History of the Arc de Triomphe in Paris
The Arc de triomphe has become one of the most famous monuments in Paris and is probably the most well known of all triumphal arches in the world. And located on the western end of the Champs Elysees at the infamous Place Charles-de-Gaulle square, it is a landmark that stands out from many others and is very hard to miss seeing when you are on holiday in Paris in the Ile de France region.
Victories of Napoleon I
The purpose for the Arc de Triomphe was to celebrate the victories of Napoleon I and his army, but unfortunately he never got to see this triumphal arc finished, but we are getting way ahead of ourselves here, so lets start at the beginning.
The Battle of Austerlitz in 1805 led to the victory for Napoleon I and it was then shortly after this victory that he declared to his soldiers, ‘you will march home through arches of victory’.
The capital city of Paris was at the heart of his empire and Napoleon I wanted this to be a grand city and in his eyes the most beautiful in the world.
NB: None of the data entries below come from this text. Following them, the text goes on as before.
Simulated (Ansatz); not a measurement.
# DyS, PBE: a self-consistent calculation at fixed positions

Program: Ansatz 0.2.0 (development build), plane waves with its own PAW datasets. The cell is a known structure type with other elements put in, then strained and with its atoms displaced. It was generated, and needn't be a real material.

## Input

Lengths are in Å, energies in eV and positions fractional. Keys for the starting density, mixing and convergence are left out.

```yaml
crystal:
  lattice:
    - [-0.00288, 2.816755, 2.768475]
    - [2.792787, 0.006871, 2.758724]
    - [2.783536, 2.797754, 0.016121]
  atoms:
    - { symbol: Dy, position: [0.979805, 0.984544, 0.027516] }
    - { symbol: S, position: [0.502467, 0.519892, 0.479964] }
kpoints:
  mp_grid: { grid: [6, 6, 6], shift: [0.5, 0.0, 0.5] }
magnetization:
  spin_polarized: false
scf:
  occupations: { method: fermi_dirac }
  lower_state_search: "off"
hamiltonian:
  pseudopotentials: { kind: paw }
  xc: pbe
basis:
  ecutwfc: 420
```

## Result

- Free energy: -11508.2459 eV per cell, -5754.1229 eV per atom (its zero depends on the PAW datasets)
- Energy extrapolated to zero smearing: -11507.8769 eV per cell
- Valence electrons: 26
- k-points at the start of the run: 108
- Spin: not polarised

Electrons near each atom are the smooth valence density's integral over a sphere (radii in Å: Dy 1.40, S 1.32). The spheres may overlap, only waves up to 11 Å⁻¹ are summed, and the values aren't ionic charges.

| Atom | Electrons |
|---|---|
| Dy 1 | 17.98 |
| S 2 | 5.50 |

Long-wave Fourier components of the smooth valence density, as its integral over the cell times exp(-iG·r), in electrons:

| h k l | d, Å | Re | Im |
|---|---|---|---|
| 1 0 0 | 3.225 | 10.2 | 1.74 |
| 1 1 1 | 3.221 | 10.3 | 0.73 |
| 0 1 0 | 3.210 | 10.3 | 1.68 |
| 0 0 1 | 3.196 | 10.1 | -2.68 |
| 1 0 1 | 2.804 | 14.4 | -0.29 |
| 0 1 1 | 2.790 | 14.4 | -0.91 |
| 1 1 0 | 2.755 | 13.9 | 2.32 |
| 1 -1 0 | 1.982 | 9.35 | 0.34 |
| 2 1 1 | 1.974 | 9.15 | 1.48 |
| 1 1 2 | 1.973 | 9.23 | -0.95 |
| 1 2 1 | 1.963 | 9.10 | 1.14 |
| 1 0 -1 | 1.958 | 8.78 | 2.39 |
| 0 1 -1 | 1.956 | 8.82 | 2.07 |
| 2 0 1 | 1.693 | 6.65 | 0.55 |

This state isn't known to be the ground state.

So in the February of 1806 plans were put in place for a column dedicated to the Grande Armee, which is the column at Place Vendome that can still be seen today. An imperial decree was also confirmed in order to complete The Pantheon and the triumphal arch was agreed upon at this time as well.
Napoleon I originally wanted the triumphal arch to be located on the East side of Paris right near the site of the former Bastille Prison and it would be a monument that would dominate the whole of the city. With these ideas in his mind, in March 1806, it was the architect Jean-Francois Chalgrin who was chosen, to find the most suitable place for the Arc de Triomphe in Paris.
After studying several different options including those of Napoleon himself, it was decided that the Place de l’Etoile at the end of the Champs Elysees was the best location, as this was ‘the’ grand avenue that had been opened up by Colbert in the 18th century and certainly the most appropriate for victory marches.
In May 1806, the trusted architects Jean-Francois Chalgrin and Jean-Arnaud Raymond were both chosen to work alongside each other and come up with the grand ideas along with the plans, so that work could start on the Arc de Triomphe.
The ideas came from the Arch of Titus in Rome as it was based upon one arch rather than those with three arches and the highest being for the victor, and on the 15th August the first stone was laid to coincide with the birth date of Napoleon.
But in the same year work also started on the other triumphal arch known as the Arc de Triomphe du Carrousel, and this smaller Arc de Triomphe is located between The Louvre Museum and the former Tuileries Palace.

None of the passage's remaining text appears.